I have seen a cache plan bloat problem like this before.
It was caused by hundreds of stored procedures implemented with passed in arguments converted to local variables, the developer's theory being that parameter sniffing was a problem, and by confounding the parameter sniffing, he was able to force recompilation of the stored procedures' query plans with every execution of the stored procedures.
His technique did improve stored procedure execution times. But the old plans remained unused in memory and the plan cache grew and grew, with many thousands of unused query plans for the same stored procedures.
To offset this problem, the developer created a SQL Agent job to execute the DBCC FREEPROCCACHE command every 4 hours, which cleared the plan cache but didn't help server performance.
I eliminated the SQL Agent job and added "WITH RECOMPILE" to all of the stored procedures. This eliminated the plan cache bloat problem.

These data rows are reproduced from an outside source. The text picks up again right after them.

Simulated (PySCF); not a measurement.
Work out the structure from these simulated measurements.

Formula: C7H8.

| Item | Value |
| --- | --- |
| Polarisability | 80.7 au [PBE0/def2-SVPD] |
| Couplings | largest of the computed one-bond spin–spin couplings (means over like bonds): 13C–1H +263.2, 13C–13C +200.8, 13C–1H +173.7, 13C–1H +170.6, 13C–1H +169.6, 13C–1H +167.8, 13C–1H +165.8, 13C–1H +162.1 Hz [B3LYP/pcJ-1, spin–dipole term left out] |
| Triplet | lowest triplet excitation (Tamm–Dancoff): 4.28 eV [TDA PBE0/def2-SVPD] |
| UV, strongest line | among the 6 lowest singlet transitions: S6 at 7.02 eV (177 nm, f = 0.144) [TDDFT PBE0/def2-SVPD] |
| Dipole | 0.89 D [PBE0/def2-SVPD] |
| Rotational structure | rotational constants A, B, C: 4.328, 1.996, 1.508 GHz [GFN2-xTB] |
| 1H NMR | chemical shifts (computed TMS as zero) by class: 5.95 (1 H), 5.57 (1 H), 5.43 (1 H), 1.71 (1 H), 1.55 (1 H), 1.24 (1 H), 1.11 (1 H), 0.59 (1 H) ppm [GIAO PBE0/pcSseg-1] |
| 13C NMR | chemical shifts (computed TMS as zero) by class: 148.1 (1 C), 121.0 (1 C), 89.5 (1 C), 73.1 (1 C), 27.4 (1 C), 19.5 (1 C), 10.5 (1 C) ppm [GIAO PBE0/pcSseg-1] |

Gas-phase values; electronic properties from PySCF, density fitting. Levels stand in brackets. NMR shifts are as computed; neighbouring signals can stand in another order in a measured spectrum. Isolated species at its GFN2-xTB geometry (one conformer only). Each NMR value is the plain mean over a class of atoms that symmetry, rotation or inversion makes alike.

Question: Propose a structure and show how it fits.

This was not an ideal solution. The "WITH RECOMPILE" clause forced no query plan reuse and added a small amount of time to every stored procedure execution. But, the stored procedures' executions times were still shorter than without the shuffling of arguments into local variables and the plan cache bloat problem disappeared.
For this particular set of stored procedures, there was a wide variance in passed in arguments, especially for date ranges, so the developer's theory about parameter sniffing may have had some validity. Empirical results from testing seemed to confirm it.